Queues 101 — At‑Least‑Once (and Why “Exactly‑Once” Is a Myth)

September 19th, 20255 min read#dev #architecture #messaging #queues #kafka #sqs #reliability #ca-duh

Design for duplicates and reordering. Use idempotency, an inbox/outbox, and per‑key ordering to get effectively‑once processing in real systems.

TL;DR

Networks fail and consumers crash; assume at‑least‑once delivery → you will see duplicates.
Get effectively‑once by combining: idempotent handlers, a dedupe store (“inbox”), and producer outbox/idempotency.
Ordering isn’t global. You get ordering per partition/key at best. If you need global order, rethink the design—or encode sequence numbers and handle gaps.
Acknowledge/commit after durable work. Use DLQs, backoff + jitter, and poison‑pill handling.
“Exactly‑once” is marketing outside a closed system. Some platforms (e.g., Kafka EOS) can do atomic offset + write within the platform, but end‑to‑end side effects still require idempotency.

1) Delivery semantics in one picture

At‑most‑once: deliver 0–1 times. No retries → fast but you may drop work.
At‑least‑once (default in practice): deliver 1–N times. Requires dedupe.
Effectively‑once: users observe each business action once, despite duplicates, via idempotency + dedupe + transactions.

Treat “exactly‑once” as effectively‑once under assumptions. The assumptions rarely hold across networks + external systems.

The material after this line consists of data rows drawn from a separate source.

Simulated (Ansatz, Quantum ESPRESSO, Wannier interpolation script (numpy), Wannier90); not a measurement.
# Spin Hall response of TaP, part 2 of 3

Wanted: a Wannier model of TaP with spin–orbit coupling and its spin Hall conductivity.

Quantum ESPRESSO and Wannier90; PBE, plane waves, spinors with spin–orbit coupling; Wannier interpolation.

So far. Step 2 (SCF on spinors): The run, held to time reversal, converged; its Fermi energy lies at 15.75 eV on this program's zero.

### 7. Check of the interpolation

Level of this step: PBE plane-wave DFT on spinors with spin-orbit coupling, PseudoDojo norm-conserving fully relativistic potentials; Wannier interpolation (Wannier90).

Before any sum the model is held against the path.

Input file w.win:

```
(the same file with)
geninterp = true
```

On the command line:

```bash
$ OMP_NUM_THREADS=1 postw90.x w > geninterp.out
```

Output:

2) Why “exactly‑once” breaks in the wild

Crashes between “side effect done” and “offset committed/ack sent.”
Retries by brokers/clients after timeouts.
At‑least‑once publishers upstream you don’t control.
External effects (email, payments, webhooks) that can’t participate in your transaction.
Clock/ordering drift: multiple producers write concurrently; global ordering is undefined.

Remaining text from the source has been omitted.